It's Thanksgiving, and a good time to be thankful for "invisibles", one of the great success stories of 2018. Their applications have gone far beyond commenting, though that's great too.
But in the spirit of taking back attention-getting symbols I've taken back **
from exponentiation (now just do infix exponents with pow
). In an idea near-simultaneously had by @IngoHohmann and I, it now acts as "comment to end of line" (or to end of block or group, whichever comes first).
What's the value of such a thing over ;
-style comments? The real power is that it clearly annotates code, and raises a visual flag of "I am not a normal source comment"
all [
blah blah blah
line two
** x: [some stuff here]
do x
]
Had you used //
it might be documentation. Maybe that line is there to illustrate a property of x, to inform the next DO line? But with **
you know it's not an illustrative comment, it's marked out code. It has to be LOADable, and stay LOADable. And your eye can scan up and down the page and see these things easily before committing them on accident.

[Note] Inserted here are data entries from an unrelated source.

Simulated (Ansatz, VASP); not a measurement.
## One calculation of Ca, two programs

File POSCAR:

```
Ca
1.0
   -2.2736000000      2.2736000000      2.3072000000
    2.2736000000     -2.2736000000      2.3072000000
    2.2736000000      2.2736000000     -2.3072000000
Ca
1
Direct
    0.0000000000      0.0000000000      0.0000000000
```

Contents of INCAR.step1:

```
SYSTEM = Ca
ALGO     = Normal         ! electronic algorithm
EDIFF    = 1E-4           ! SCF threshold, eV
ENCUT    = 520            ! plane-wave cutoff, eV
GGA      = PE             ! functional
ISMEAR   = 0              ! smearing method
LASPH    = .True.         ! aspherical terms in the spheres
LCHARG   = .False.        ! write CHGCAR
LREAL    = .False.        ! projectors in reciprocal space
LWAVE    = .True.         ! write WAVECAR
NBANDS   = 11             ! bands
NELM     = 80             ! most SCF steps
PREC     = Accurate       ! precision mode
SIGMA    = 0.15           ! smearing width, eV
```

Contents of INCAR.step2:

If you want to use it in the middle of a line, curb its to-end-of-line-ness by putting it in a GROUP!:
any [this runs (** my-function "code that doesn't run") this runs too]
If you start a BLOCK! or GROUP! which then has newlines in it, that element will be the last thing considered...commented out to its end delimiter:
>> print "this runs" ** (
print "this does not run"
) print "this runs too"
(We could make that not work, by detecting arrays with newlines in them, and error?)